A CNN handwritten digit recognizer with graphical UI, implemented with Python (tensorflow, kivy).
一个带界面的CNN手写数字识别,使用Python(tensorflow, kivy)实现。
This is a simple handwritten digit recognizer application, implemented with only Python language. Basically, I use Tensorflow to build the CNN classifier as the recognizer, and use Kivy to realize the UI. This program supports mouse or touch screen, and can recognize 0-9 altogether 10 numbers. The keypoint is as follows:
- Use Tensorflow (as well as its Estimator API) to build the CNN model. Use MNIST dataset to train the model.

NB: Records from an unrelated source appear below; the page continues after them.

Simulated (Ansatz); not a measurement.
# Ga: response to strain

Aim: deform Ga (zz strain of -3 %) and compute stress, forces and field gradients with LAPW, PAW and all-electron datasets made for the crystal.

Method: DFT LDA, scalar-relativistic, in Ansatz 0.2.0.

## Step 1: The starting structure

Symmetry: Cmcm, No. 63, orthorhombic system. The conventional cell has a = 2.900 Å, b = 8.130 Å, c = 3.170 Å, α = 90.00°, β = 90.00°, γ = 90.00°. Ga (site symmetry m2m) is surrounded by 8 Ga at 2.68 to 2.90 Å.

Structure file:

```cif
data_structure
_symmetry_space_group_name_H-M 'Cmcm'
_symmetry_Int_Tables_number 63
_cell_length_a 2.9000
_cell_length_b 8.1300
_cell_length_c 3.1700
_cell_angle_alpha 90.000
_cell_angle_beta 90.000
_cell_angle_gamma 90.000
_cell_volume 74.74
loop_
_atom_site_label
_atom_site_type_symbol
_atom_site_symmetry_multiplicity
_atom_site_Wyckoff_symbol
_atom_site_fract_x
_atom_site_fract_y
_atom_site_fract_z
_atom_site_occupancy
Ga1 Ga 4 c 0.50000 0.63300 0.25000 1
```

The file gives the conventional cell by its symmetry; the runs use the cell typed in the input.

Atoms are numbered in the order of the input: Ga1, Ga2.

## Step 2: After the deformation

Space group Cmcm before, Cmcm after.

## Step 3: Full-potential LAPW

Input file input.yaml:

- Use Kivy to build the UI.
- After drawing digit on the Kivy App window, the app export the digit as a image, which, after being processed with PIL, is feeded to the CNN model. The recognition result is displayed on the window later.
这是一个简单的手写数字识别小应用,全部使用Python语言实现,主要使用Tensorflow搭建CNN分类器作为后台识别器,使用Kivy框架编写前端界面,支持鼠标或触控操作,能够识别0-9这10个数字。实现的技术要点如下:
- 使用Tensorflow(和其Estimator API)构建CNN模型,使用MNIST数据集训练模型;
- 使用Kivy框架构建前端界面;
- 在Kivy界面上写字后,将界面导出成图片,使用PIL处理后喂给后端的CNN进行识别,识别结果显示在界面上。
- Python 3
- Tensorflow
- Kivy
- Numpy
- PIL
Run the main app:
python main.py
Train the model (trained model is included, so the main app can work immediately)
python trainer.py
You can also modify some hyperparams in trainer.py
.
使用以下命令启动主程序:
python main.py
使用一下命令进行模型的训练(已有训练好的模型,可以直接使用):
python trainer.py
可以在trainer.py
文件中更改各种模型的超参数。
Some existing problems, which I will try to find out the reasons and fix in the future when I'm free. There we have:
- When drawing digit at the first time after the app runs, the response time is quite long. I guess it's about the loading of tf, and multi-thread may help.
- The effectiveness of the recognition is not very good. The classifer is easy to mix some digits (like 2 & 7, 2 & 3, 0 & 6 etc.).
- If I modify the x in MNIST dataset, changing values not equal to 0 into 1, the training speed will be much slower. I don't know why.
If you know how to handle these existing problem, or any other problems, feel free to let me know. Thank you!
现在已知存在的问题,之后有时间再找原因修复。问题有:
- 启动程序后,第一次写字,响应速度慢,猜想是第一次要加载tf相关的东西,拖慢了速度,估计可以用多线程解决;
- 识别效果一般,有几个数字(如2和7,2和3,0和6)经常混淆;
- 若将MNIST数据集进行处理,将x中所有非0值改为1,训练速度会极大的下降,不知道是为什么。
存在的这些问题或其他问题,若有大神知道原因或解决方法,求告知。
I wrote it just for fun, btw learn the use of Tensorflow and git. I'm new to TF and DL. Any seggestions is welcomed. Thank you!
这个小程序就是自己写着玩,顺便学学Tensorflow和git的使用。TF和深度学习新手,请多包涵,请多指导。